Emergency services and local authorities across Yorkshire have joined forces to highlight the dangers of open water swimming and the importance of staying safe this summer.
The warning comes after the recent hot weather led to a series of tragic water incidents both on beaches, and in lakes, rivers, reservoirs and canals.
The heatwave over the last few weeks has led people to look for ways to cool off, including in bodies of unsupervised open water.
However, doing so unaware of the dangers that come with swimming in these areas leads to many people quickly finding themselves in trouble.
In response to the recent tragic incidents, over 30 organisations in Yorkshire have come together for the first time to drive home the importance of being water-wise and understanding how to be safe in and around water.
This includes all Fire and Rescue Services, Police forces and Local Resilience Forums across Yorkshire, together with several Local Authorities, Yorkshire Water, Yorkshire Air Ambulance, Yorkshire Ambulance Service, the Environment Agency, Canal & River Trust, HM Coastguard, the RNLI, the Royal Life Saving Society UK (RLSS UK) and Outdoor Swimming Society.

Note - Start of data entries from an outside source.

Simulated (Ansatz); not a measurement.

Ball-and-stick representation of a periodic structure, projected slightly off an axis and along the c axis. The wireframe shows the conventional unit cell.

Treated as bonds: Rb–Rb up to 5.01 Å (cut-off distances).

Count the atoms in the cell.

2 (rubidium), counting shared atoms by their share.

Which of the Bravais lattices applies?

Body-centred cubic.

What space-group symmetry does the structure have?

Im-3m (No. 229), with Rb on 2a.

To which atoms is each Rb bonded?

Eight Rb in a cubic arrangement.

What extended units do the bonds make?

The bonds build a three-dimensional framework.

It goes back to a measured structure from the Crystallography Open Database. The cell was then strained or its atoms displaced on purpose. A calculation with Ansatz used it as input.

They are all backing a campaign as part of West Yorkshire Prepared, to increase awareness of the dangers of open water swimming for inexperienced people.
Dave Walton, Deputy Chief Fire Officer for WYFRS and co-Chair of West Yorkshire Prepared, said: “Unfortunately, as many people will have seen in the news, there has been a marked increase in the number of tragic water incidents recently, which have required the assistance of emergency services across Yorkshire.
“Sadly, in most cases, these incidents would have been preventable if more people were aware of the multitude of hazards when entering open water bodies such as lakes, reservoirs, canals, rivers and the sea.”
From Summer 2020 to now, there have been at least 180 inland water incidents across Yorkshire. Of which there have been 18 fatalities.
West Yorkshire Prepared says that spreading awareness and knowledge of the hazards of open water – both inland and at the coast – could help to drastically reduce the number of people who get into difficulty each year.
As part of the campaign drive, the organisations have shared some key messages
To remember when entering or considering entering open water:
- Do not drink and dive – Alcohol and swimming do not mix! Alcohol badly affects judgement, swimming ability and body temperature.
- Stick together – whether they swim with you or watch from the shore, always make sure you have someone with you who can call for help if you get into difficulties. Always keep an eye on non-swimmers and children, even in shallow areas as they may unexpectedly drop off steeply.
- Read the signs – Read the signs! If the landowner has put signage up saying the water isn’t safe to enter please take notice. There could be dangerous currents, obstacles or poor water quality, even if it looks okay on the surface.
- Acclimatise – cold water shock kills – As hot as it may be on land, water bodies in Yorkshire remain very cold all year round. Jumping or diving into cold water can cause a gasp reflex, which may cause you to inhale water, followed by rapid breathing (hyperventilation) which can lead to panic and possibly drowning. Paddling/wading gives your body the chance to adjust to the temperature and helps reduce the risk.
- What lies beneath – Unexpected obstacles, machinery, strong rips or currents and hidden depths are all dangers to experienced and non-experienced swimmers alike.
- If in doubt, stay out – if you’re at all unsure of the water temperature, depth or quality, or don’t know if there are hidden dangers (e.g. obstacles, currents), don’t risk it. Swim at a lifeguarded area instead.
Additionally, they highlight the importance of remembering to choose beaches with lifeguards, adhering to local warning flags and signs, and making sure you are aware of tide times if you are going to swim in the sea.
If you get caught in a rip current in the sea, don’t try to swim against it –follow the RNLI’s Float to Live advice.
‘Simple but important advice’
Nick Ayers, Regional Water Safety Lead at the RNLI, said: “If you do decide to go swimming – whether in open water or at a swimming pool – and end up getting into difficulty, the simplest but most important advice is Float to Live.
“Fight your instinct to thrash around. Lean back and extend your arms and legs. Float until you can control your breathing. Only then, call for help or swim to safety.
“If you see someone in trouble in the water, call 999 or 112. If you’re at the coast, ask for the Coastguard. If you’re inland, ask for the fire service.”
To take part in open water swimming safely there are many local outdoor swimming clubs and groups who can offer advice on the safest way to take part in the activity such as The Outdoor Swimming Society.
The Royal Life Saving Society UK (RLSS UK) website also has information on water safety lessons, including resources and toolkits for children and families, which are all free to access.
RLSS UK’s Charity Director, Lee Heard, said: “As tempting as it may be to go for a quick dip on a hot day, open water swimming can be dangerous even for the most experienced swimmers due to a multitude of hazards.
“If you’re at all unsure, the best advice is to stay out of the water or find a swimming area with lifeguards.”